Intro to R - 5. R for Data Science

What is Data Science?

Data Science

Data Science is still evolving. One definition by Hal Varian (Chief economist at Google and professor at UC Berkeley) is:

The ability to take data – to be able to understand it, to process it, to extract value from it, to visualize it, to communicate it – that’s going to be a hugely important skill in the next decades._ – Hal Varian

Data Science

Data Science LifeCycle

Source: https://datascience.berkeley.edu/about/what-is-data-science/

Predictive Modeling

Predictive modeling includes

  • Data mining

  • Machine learning

  • Prediction

    • regression (predict a number, e.g., the age of a person)
    • classification (predict a label, e.g., yes/no)

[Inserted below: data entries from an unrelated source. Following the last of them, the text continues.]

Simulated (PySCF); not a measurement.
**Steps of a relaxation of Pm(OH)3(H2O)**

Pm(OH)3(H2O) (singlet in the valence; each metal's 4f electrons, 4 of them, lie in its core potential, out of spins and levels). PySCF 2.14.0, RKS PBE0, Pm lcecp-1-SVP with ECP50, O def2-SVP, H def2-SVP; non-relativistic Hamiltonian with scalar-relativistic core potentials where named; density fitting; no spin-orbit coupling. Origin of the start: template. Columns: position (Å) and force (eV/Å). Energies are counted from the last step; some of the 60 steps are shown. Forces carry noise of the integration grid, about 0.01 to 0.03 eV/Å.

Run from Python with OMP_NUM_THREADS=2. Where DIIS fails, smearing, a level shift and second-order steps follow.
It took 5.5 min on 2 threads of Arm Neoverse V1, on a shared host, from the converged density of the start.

Predictive Modeling Workflow

Workflow of Predictive Modeling

Predictive Modeling Workflow in R

Workflow of Predictive Modeling with R

Example

data(mtcars)    # Load the dataset
knitr::kable(head(mtcars))
mpg cyl disp hp drat wt qsec vs am gear carb
Mazda RX4 21 6 160 110 3.9 2.6 16 0 1 4 4
Mazda RX4 Wag 21 6 160 110 3.9 2.9 17 0 1 4 4
Datsun 710 23 4 108 93 3.9 2.3 19 1 1 4 1
Hornet 4 Drive 21 6 258 110 3.1 3.2 19 1 0 3 1
Hornet Sportabout 19 8 360 175 3.1 3.4 17 0 0 3 2
Valiant 18 6 225 105 2.8 3.5 20 1 0 3 1

Note: kable in package knitr is used to pretty-print the table because the slides were created with Markdown.

Example: Predict Miles per Gallon

library(ggplot2)
ggplot(mtcars, aes(x = wt, y = mpg)) + geom_point()

Linear Regression

model <- lm(mpg ~ wt, data = mtcars)
model
## 
## Call:
## lm(formula = mpg ~ wt, data = mtcars)
## 
## Coefficients:
## (Intercept)           wt  
##       37.29        -5.34

Formula Interface

R often uses a “model formula” to specify models of the from response ~ predictors. See ? formula for details.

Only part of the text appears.